Westminster comes to Cubbington, part 2

(… continued from Westminster comes to Cubbington, part 1, posted on 14 Oct 2014).

The biggest problem with multi-site visits of the type that Members of the HS2 Select Committee are undertaking, in their mission to visit communities along the length of the HS2 Phase 1 route, is time constraints. There has been, initially at least, a tendency to over-estimate what can be achieved in a day, particularly with the nights drawing in now, and there are any number of ways that delays can occur on the day to put the whole programme at risk. When I was first told about the proposed visit to Cubbington I was advised that I should plan for the Committee to be with us for twenty to thirty minutes. The itinerary that I had in mind at that stage, which was really the bare minimum, would have been a bit of a squeeze to fit into such a brief visit, to say the least. So I was very relieved to learn, just a few days after the initial meeting with our Member of Parliament had taken place, that there had been a rethink on how much to cram into the first day of the visit, and that our allocation of time in Cubbington had been increased to one hour. This meant that not only could I feel more confident in achieving my programme, but it was possible to squeeze in a further visit that was really a priority but had been sacrificed as being impossible within the original time allocation.
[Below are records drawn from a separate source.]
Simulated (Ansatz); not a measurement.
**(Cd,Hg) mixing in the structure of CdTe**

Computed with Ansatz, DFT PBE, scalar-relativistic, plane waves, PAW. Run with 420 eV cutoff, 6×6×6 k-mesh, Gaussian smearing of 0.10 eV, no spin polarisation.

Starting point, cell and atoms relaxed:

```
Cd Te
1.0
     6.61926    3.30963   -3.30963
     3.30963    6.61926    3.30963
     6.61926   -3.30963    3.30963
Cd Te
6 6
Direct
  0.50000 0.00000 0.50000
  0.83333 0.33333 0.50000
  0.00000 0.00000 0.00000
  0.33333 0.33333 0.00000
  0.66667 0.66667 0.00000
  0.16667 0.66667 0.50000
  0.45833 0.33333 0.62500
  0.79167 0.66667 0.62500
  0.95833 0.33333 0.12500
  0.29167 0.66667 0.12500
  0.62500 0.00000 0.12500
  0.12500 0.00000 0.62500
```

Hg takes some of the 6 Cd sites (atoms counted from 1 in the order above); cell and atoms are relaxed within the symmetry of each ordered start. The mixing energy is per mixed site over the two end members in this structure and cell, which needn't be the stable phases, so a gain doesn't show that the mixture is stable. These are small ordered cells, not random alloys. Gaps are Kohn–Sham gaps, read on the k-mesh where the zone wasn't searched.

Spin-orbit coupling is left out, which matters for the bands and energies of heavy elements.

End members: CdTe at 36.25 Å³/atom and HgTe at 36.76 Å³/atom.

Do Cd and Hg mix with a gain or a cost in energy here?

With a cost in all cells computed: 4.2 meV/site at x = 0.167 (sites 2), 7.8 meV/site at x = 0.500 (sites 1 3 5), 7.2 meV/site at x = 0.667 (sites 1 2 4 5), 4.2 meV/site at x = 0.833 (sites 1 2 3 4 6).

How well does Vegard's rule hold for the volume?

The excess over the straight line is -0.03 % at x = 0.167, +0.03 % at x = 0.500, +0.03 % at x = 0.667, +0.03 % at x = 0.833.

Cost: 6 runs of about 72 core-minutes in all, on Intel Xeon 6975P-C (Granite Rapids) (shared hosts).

The moral is that if you don’t think that the schedule proposed by the Private Bill Office is feasible, then say so.

With the route to be taken and the sights to be seen being settled, it was then vital to make all the necessary arrangements and ensure that we were fully prepared to get the best out of the visit. This entailed more than just seeking the agreement of landowners, lining up residents prepared to talk to the MPs and arranging for 4×4 vehicles, and drivers, to be available.

One topic that exercised our action group was, bearing in mind the guidelines that we had been given about how residents should conduct themselves in talking with the MPs and HS2 Ltd representatives, how we could control this situation to ensure that the right message was conveyed and that things did not get out of hand? In particular, we felt that we did not want too many residents to take part, risking a disorderly gathering, but, on the other hand, did not want so few residents present as to give the impression of a lack of interest in the local community. The itinerary, which had been published on the Select Committee’s website and so was in the public domain anyway, only provided one possibility for public access to the MPs and that was by the wild pear tree, which is on a public footpath but is about ten minutes’ walk from our village and the nearest road. So we decided to compromise by e-mailing everyone on our contact list with the details and a brief summary of how to conduct themselves – what the e-mail described as “a few pointers for the visit”.

One item of advice that I had been given was to ensure that all points where the proposed route would cross roads over which the Committee’s coach would pass were clearly marked – there are three such crossings in our area and the route planned for the coach would take in all three. Almost since our group was formed, we have ensured that roadside posters have been displayed at these crossings, and these have become a “permanent” reminder for our residents and visitors. These are, of necessity, set back from the roadside, fixed to convenient trees, gates and posts. We felt that we needed something more obvious for the MPs’ visit, and one member of our Group’s management committee and a neighbour of his spent some time on the day before the visit, in not too pleasant weather, putting up temporary signs right at the roadside and stringing out tape – see the photograph below – and went out again soon after the visit to remove all the detritus so that we didn’t get into trouble with the police or local authorities.

Temporary road crossing markers

Temporary road crossing markers

We were also advised that a display board had gone down well with the Members of the Committee on a previous visit and we felt that we should copy this idea. The answer to the problem of where to site a display board was provided by our neighbours in Offchurch. They were planning to unload the coach at their village hall, to give the visitors a comfort break and a chance to talk to local residents, and generously offered us space on a board that they would be setting up in the hall.

As it turned out, the display board became a joint effort with Offchurch, and with our neighbours from Weston under Wetherley also involved. The exhibits included sections of HS2 Ltd “as built” maps annotated to show issues and proposed solutions, a graph showing how the trackbed height throughout our community forum area has been increased significantly since the 2011 consultation – something that I moaned about in my blog A change of heart (posted 18 Apr 2013) – and some photographs, including spring flowers in South Cubbington Wood and the veteran wild pear tree in blossom.

Gathered around the display board in Offchurch village hall

Gathered around the display board in Offchurch village hall

This board appeared to be a success on the day, and one of the MPs even asked for a short presentation of what it contained. The photograph above shows Offchurch HS2 Action Group Chairman Professor Mike Geddes, who blogs on HS2: The Regional Impact, responding to this request. Committee Chairman, Robert Syms MP, is immediately to the left of Mike in the image, in the blue coat.